1. pwhitfield - November 6th, 2008 at 7:45 am
I’m delivering a ‘Sound for media’ module at an HE institution in the UK and I’m using a ning network (albiet set to private) for all portfolio development, discussions and communication, then a wikispaces site for resources. The students choose there own platform for their final portfolio spaces, but MS word and CDs are banned! I’m free at last! There are just so many benefits and I can’t see any reason to go back to paper or even a vle.
2. TLT CoffeeRead: Embedding Student Expectations, by Cole Camplese : Education Technology Services - November 6th, 2008 at 8:10 am
[...] Embedding Student Expectations [...]
3. drs18 - November 6th, 2008 at 8:40 am
Powerful insight and stimulating questions. I’d love to see the ideas of portfolio thinking and content aggregation coupled with life long learning, distributed resources, and a broad community used to model learning that’s not technology or media focused. What do the changes in learning, communication, and resource management mean to a course in archaeology? or mechanical engineering? Will any model we create apply across the university’s list of courses? I have no idea, of course; there are certainly aspects that will. I wonder what the impact change will have on which careers students value?

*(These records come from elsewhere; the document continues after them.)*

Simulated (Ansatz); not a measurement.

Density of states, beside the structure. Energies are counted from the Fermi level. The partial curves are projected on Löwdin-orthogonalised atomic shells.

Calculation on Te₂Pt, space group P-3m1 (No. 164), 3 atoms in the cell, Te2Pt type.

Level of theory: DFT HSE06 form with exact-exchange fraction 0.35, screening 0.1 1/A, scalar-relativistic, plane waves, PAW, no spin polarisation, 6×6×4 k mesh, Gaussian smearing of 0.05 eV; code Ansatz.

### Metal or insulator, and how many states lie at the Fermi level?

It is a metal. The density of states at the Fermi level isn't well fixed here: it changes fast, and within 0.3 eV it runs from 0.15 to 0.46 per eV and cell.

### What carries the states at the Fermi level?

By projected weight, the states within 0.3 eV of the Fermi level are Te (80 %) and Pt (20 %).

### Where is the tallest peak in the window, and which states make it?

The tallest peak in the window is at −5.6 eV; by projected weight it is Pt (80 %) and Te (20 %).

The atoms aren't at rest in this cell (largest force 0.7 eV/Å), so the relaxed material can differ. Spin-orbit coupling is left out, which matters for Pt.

4. pbach - November 6th, 2008 at 8:59 am
No doubt the post makes insightful claims. My first concern is that overtaxed professors, especially ones on tenure-track, may not have time to rethink the old school ways of interacting with students and designing their courses. If change is on the horizon, it’s going to be a slow one. In a college where both students and professors are skilled in web 2.0 tech, integrating new web media into their curriculum is easier because technology is part of the program. But in other faculties, take English, for example, both students and professors may not be as technically literate. Yet, although students may be comfortable using social networking sites and youtube, senior professors are probably not. Also, junior professors, even if they are versed in web 2.0 technologies, may not be recognized by the department for bringing new media into the curriculum. Junior professors spend their time on things that will get them tenure and if rethinking a course using new media does not reward them for tenure, at least somewhere along the line, then they are less likely to do it. However, I could see integrating new learning through web 2.0 reflecting back positively on teaching evaluations, and that would count for tenure.
What I like about the possibilities of web 2.0 and new media is the ability for students to go find things that interest them and synthesize their learning through creativity.
5. aprilsheninger - November 6th, 2008 at 9:47 am
It is an amazing time that we live in and I agree that the future is now. I have been thinking about education a lot lately, but not necessarily only college level instruction. I was talking to a friend yesterday about the struggles that her child is having in school because the curriculum that is taught in the local school district is so inflexible, closed and limited. He has a different learning style than the curriculum allows for and a learning disorder on top of that. He’s falling behind and the teacher’s only recourse is to hold him in from recess to try to catch him up. His mom is beside herself because he needs physical activity to be able to concentrate better as part of his learning disability. She was complaining about “No Child Left Behind” and asking me what our new President’s view on it was. I told her what I thought it is was, but I don’t want to get into politics here. So what does this have to do with the discussion?
Will children progressing through elementary, middle and high schools with such strict and intellectually limiting curricula be prepared for the types of activities that Cole described? If we could somehow begin embedding student expectations earlier and develop curricula for k-12 with more modern expectations and better standards, I think we can get there. Of course this is more of a talk about education reform that open education, but might they not converge at some point or have they already begun to?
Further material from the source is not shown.